Why small businesses matter here

Much of the policy debate is not abstract. For many small sellers, messaging‑driven conversions are a pre‑paid, conversational sales channel: a customer clicks an ad, asks a question, receives a price, and completes a sale or picks up an order. That workflow is inexpensive, frictionless and local. If regulators impose a blunt prohibition on sharing even minimal signals needed to evaluate whether an ad led to a sale or to detect fraud, ad platforms may scale back or increase the cost of directing customers into messaging threads — and small merchants would lose an affordable acquisition channel.

Alternate regulatory approaches (beyond a blanket ban)

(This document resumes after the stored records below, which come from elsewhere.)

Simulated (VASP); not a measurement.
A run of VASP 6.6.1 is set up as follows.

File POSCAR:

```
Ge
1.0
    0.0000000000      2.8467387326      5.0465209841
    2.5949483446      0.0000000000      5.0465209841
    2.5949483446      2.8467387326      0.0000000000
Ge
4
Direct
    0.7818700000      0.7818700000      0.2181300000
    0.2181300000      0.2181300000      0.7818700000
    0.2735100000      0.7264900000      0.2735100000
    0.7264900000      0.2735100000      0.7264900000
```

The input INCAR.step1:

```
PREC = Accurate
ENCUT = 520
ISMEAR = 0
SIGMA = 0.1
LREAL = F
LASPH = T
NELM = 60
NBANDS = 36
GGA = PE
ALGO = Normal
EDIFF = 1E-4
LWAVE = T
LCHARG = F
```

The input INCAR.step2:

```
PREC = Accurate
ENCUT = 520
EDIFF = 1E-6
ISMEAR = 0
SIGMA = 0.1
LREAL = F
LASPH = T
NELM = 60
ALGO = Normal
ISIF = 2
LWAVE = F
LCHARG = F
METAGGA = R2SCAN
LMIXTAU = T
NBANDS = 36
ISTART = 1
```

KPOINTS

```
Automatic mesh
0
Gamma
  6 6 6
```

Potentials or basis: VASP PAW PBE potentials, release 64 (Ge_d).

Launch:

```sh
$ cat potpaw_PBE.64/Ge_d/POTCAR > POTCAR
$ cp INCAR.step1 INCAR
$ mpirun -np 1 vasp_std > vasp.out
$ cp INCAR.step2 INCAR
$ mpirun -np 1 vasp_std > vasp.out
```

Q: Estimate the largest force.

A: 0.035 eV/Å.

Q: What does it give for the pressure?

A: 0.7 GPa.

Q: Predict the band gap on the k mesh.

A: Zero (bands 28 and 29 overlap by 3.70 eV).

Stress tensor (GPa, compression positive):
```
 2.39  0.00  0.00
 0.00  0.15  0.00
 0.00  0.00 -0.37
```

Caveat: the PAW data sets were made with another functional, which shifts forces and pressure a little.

A proportional regulatory response can reconcile privacy concerns with commercial realities. Options include:

  • Purpose and purpose‑limitation rules: allow narrowly defined, auditable uses (e.g., anti‑fraud, ad measurement) while prohibiting repurposing for unrelated profiling.
  • Granular consent and revocable opt‑in: require explicit choice for advertising‑related sharing, with clear user interfaces and easy withdrawal.
  • Privacy‑preserving measurement: mandate aggregated, anonymised reporting (cohort measurement, differential privacy) instead of user‑level sharing.
  • Independent audits and transparency: regular third‑party assessments to verify that encrypted content is not accessed and that any signals shared meet stated limits.
  • Time‑bound, proportionate remedies: craft behavioural remedies that are limited in scope and duration and accompanied by impact reviews on SMEs.

Practical recommendations

For policymakers:

  • Conduct an impact assessment focused on MSMEs before imposing sweeping operational bans.
  • Design rules that are technology‑neutral and outcome‑focused (protect privacy, prevent anti‑competitive gatekeeping).
  • Require clear, standardised consent flows and mandate independent audits to build public trust.

For small businesses:

  • Diversify channels: don’t rely exclusively on a single ad‑to‑messaging funnel; combine organic, marketplace and payment alternatives.
  • Track first‑party conversion signals: use your own booking or confirmation pages to measure outcomes without sharing extra user data.
  • Prioritise customer relationships: encourage customers to opt in to communications with clear benefits (receipts, offers, faster service).

Why nuance matters

A knee‑jerk prohibition can feel satisfying in its simplicity, but law and policy operate in complex ecosystems. A carefully calibrated remedy can protect privacy and competition while preserving digital pathways that sustain livelihoods. Conversely, a blunt rule risks shifting costs onto the smallest economic actors and could entrench larger intermediaries who can internalise compliance costs.

Closing

I recognise the power of the court’s concern: citizens’ privacy must be zealously guarded. At the same time, remedies should be proportionate, evidence‑based and sensitive to the downstream effects on ordinary businesses and consumers. The task for regulators, judges and industry is to find that balance: strong privacy protections that do not inadvertently throttle the very entrepreneurs who are building India’s digital economy.